Error running tFileInputExcel

One Star

Error running tFileInputExcel

I'm just getting started loading Excel files into Talend.
When adding an Excel sheet to the Metadata, it will find the Excel sheet, but it errors when pulling up a preview.
I added all the parameters to the tFileInputExcel component as built-in. All it is doing is reading from Excel file to tLogRow. I get this error.
Exception in thread "main" java.lang.NoClassDefFoundError: org/dom4j/DocumentException
at org.apache.poi.openxml4j.opc.OPCPackage.init(OPCPackage.java:154)
at org.apache.poi.openxml4j.opc.OPCPackage.<init>(OPCPackage.java:141)
at org.apache.poi.openxml4j.opc.Package.<init>(Package.java:54)
at org.apache.poi.openxml4j.opc.ZipPackage.<init>(ZipPackage.java:99)
at org.apache.poi.openxml4j.opc.OPCPackage.open(OPCPackage.java:207)
at org.apache.poi.openxml4j.opc.OPCPackage.open(OPCPackage.java:186)
at org.apache.poi.POIXMLDocument.openPackage(POIXMLDocument.java:67)
at org.apache.poi.xssf.usermodel.XSSFWorkbook.<init>(XSSFWorkbook.java:232)
at lists.loadmasterfile_0_1.LoadMasterFile.tFileInputExcel_1Process(LoadMasterFile.java:763)
at lists.loadmasterfile_0_1.LoadMasterFile.runJobInTOS(LoadMasterFile.java:1665)
at lists.loadmasterfile_0_1.LoadMasterFile.main(LoadMasterFile.java:1530)
Caused by: java.lang.ClassNotFoundException: org.dom4j.DocumentException
at java.net.URLClassLoader$1.run(Unknown Source)
disconnected
at java.net.URLClassLoader$1.run(Unknown Source)
at java.security.AccessController.doPrivileged(Native Method)
at java.net.URLClassLoader.findClass(Unknown Source)
at java.lang.ClassLoader.loadClass(Unknown Source)
at sun.misc.Launcher$AppClassLoader.loadClass(Unknown Source)
at java.lang.ClassLoader.loadClass(Unknown Source)
... 11 more

I checked under Modules and everything related to poi.*.java is installed. Not sure what I'm missing
UPDATE: Forgot to say that I am using Talend Open Studio 5.4.1
Seventeen Stars

Re: Error running tFileInputExcel

This should not happened.
Check in the plugin dir the plugin org.talend.libraries.excel_5.4.1.r111943 and you should find theses files:
poi-3.6.jar
poi-3.8-20120913_modified_talend.jar
poi-3.9-20121203.jar
poi-ooxml-3.8-20121127_modified_talend.jar
poi-ooxml-3.9-20121203.jar
poi-ooxml-schemas-3.8-20120326.jar
poi-ooxml-schemas-3.9-20121203.jar
poi-scratchpad-3.8-20120326.jar
simpleexcel.jar
talendExcel.jar
I guess it is necessary to load modules.
One Star

Re: Error running tFileInputExcel

All of these files exist under this folder path:
C:\Talend\TOS_DI-Win32-r111943-V5.4.1\plugins\org.talend.libraries.excel_5.4.1.r111943\lib\
Do they need to be moved up to the plugins folder?
One Star

Re: Error running tFileInputExcel

I read something about the classpath variable. I have that set. Would that cause a problem?
Four Stars

Re: Error running tFileInputExcel

Make sure dom4j.jar is in the classpath.
Vaibhav
Moderator

Re: Error running tFileInputExcel

Hi,
I read something about the classpath variable. I have that set. Would that cause a problem?

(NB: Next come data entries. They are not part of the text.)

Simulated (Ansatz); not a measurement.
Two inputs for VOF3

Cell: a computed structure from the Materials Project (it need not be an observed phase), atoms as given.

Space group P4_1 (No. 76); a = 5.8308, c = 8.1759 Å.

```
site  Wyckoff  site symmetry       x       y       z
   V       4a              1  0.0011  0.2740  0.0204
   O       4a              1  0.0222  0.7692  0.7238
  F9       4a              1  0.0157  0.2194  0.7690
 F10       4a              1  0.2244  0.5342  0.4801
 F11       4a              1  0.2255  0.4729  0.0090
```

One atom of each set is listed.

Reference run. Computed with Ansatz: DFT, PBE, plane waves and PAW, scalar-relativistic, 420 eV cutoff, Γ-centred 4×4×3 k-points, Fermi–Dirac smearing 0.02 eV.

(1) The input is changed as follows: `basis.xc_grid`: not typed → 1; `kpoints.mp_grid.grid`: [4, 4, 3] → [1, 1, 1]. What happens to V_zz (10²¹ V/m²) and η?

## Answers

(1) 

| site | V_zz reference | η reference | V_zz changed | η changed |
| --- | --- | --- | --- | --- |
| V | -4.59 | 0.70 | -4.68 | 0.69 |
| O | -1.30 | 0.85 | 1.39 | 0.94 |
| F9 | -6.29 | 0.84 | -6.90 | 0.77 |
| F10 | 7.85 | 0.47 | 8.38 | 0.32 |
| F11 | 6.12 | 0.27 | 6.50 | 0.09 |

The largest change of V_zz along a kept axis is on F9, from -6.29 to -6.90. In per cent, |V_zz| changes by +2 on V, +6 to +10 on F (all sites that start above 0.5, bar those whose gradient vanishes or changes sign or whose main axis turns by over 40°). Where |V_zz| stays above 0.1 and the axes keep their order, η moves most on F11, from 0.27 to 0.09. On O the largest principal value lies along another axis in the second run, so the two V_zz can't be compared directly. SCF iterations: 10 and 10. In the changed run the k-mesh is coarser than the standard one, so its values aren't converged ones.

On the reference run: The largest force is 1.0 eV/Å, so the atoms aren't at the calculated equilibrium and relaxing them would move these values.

Did your studio work well before? We have seen that you use 32 bit talend studio. Did you use 32 bit JDK?
Best regards
Sabrina
--
Don't forget to give kudos when a reply is helpful and click Accept the solution when you think you're good with it.
One Star

Re: Error running tFileInputExcel

dom4j.jar was not in the jdk/lib folder (the destination of my classpath). So I copied it into that location and tried it again, but got the same errors.
I just downloaded the Talend Open Studio installation file. The path is TOS_DI-Win32-r111943-V5.4.1\, but I am actually using the TOS_DI-win-x86_64.exe application to run the program. My understanding was that executable runs it in 64 bit mode.
I have Windows 8.1 64 bit and I installed java 64 bit.
Is there a different installation file I can use to install a 64 bit version of Talend?
One Star

Re: Error running tFileInputExcel

Correction on my last entry. I was not getting the same errors today. Sorry I didn't look that close when I got in today.
I restarted my machine today and when I got in, I was no longer getting java.lang.NoClassDefFoundError. (In my previous post I said I copied the dom4j.jar into the classpath. I removed it so I could test with my settings as of this morning.)
Now I was getting error: java.lang.OutOfMemoryError: GC overhead limit exceeded
I am trying to read data from a .xlsx file. I opened the Excel file and saved it as a .xls and as a .csv to see what the difference was.
Using .xlsx file: Original file, size 14,600 KB
tFileInputExcel -> row1(main) -> tLogRow
tFileInputExcel settings: Read excel2007 file format(xlsx) = CHECKED, All sheets = CHECKED, Header = 1, Limit = 20 (for testing)
This resulted in the error java.lang.OutOfMemoryError: GC overhead limit exceeded
Using .xls file: Copy of the original saved from Excel, size 16,569 KB
tFileInputExcel -> row1(main) -> tLogRow
tFileInputExcel settings: Read excel2007 file format(xlsx) = NOTchecked, All sheets = CHECKED, Header = 1, Limit = 20 (for testing)
This results in a warning: Cannot read name ranges for _FilterDatabase - setting to empty
But the 20 rows are written to the output anyway.
Using .csv file: Copy of the original saved from Excel, size 19,239 KB
tFileInputDelimited -> row1(main) -> tLogRow
tFileInputDelimited settings: Row Separator = "\n", Field Separator = ",", Header = 1, Limit = 100 (for testing)
The result is that the 100 rows are written to the output
In Talend, I then went to Window -> Preferences -> Talend -> Run/Debug.
I changed the Job Run VM argument from -Xmx1024M to -Xmx10G (I have 16G ram in my 64 bit machine).
Reran the .xls file. Same result as above.
Reran the .xlsx file. Result is that the 20 rows are written to the output.
No idea what was going on with my original error: java.lang.NoClassDefFoundError.
But it seems to be working now and after increasing the memory usage, reads the Excel files just fine.
Seventeen Stars

Re: Error running tFileInputExcel

Wau, 10G for a job. OK that is by far to much. There must be something in your job what "eats" memory. It could happen the class loader needs also some memory and if it starts working just when the next classes should be loaded and if at this time the memory is full you probably will get this misleading error message.
Four Stars

Re: Error running tFileInputExcel

Hi,
>>
Job Run VM argument from -Xmx1024M to -Xmx10G is
10G is something very unusual because your file size is very small.
1) Are there any other memory intensive processes running on machine?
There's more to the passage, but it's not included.